The performance investigations on the 8.0 release branch have lead to pinpointing and addressing incosistent behaviour. For that, we created yet another local reproduction with the workbench's forge-stress benchmark.

Currently we're working on scaling up the dataset size (UTxO and delegations) on the AWS cluster to gain further insight into 8.0 and subsequent releases.

Additionally, we've refined the trace-bench family of profiles that target benchmarking our own new tracing system.

Tracing

Optimization of the tracing system has identified several locations where inefficient serializations were used; those were not originally intended to run on a performance-critical codepath. We've worked on improving those, as well as eliminating cases of redundant conversion between different serialization formats. This has brought down both memory and CPU impact of the tracing system.

Infrastructure & Analysis

Dataflow documentation

The LogObject CLI locli is at the heart of our analysis and reporting pipeline. To increase its accessibility and facilitate further development, we're creating a detailed and illustrated documentation of all dataflows that happen during analysis and reporting.

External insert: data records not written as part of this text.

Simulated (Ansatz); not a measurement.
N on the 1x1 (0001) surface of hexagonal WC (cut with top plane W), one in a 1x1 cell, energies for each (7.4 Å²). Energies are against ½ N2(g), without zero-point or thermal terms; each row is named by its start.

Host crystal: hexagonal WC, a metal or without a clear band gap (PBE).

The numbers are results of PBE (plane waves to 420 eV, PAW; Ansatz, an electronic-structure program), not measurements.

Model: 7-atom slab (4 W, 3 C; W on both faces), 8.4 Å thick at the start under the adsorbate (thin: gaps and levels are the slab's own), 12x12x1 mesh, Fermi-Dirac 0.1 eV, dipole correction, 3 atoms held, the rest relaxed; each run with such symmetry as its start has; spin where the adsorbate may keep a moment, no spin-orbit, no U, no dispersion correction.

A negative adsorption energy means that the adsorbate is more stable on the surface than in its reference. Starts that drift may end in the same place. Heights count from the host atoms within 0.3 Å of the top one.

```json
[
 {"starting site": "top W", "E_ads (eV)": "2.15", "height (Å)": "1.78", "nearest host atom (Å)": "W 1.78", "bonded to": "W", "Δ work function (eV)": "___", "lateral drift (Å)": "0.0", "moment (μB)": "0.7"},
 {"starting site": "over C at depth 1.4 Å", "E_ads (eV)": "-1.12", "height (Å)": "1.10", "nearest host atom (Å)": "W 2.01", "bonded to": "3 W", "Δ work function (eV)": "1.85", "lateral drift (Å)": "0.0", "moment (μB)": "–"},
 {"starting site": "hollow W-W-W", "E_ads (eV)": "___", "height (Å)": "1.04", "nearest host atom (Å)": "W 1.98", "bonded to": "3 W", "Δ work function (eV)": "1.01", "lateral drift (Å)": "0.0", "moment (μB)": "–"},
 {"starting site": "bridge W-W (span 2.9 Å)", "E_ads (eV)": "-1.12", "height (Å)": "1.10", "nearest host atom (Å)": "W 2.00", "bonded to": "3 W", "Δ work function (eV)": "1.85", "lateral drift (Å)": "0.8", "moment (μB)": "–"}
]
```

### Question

Remove redundant Plutus flake input

This step is the conclusion of porting Plutus benchmarking scripts to our own library. By finally removing the now unnecessary flake input, we simplify the dependency graph for cardano-node, as well as enable immediate feedback when developing Plutus benchmarks.

Nomad backend

Sophisticated placement of nodes across various regions of the globe is a cornerstone of the model cluster we use for benchmarking. This capability has now been added to the Nomad backend and can be controlled with Nomad job descriptions. A PR with this, along with various quality-of-life improvements, has been merged to master.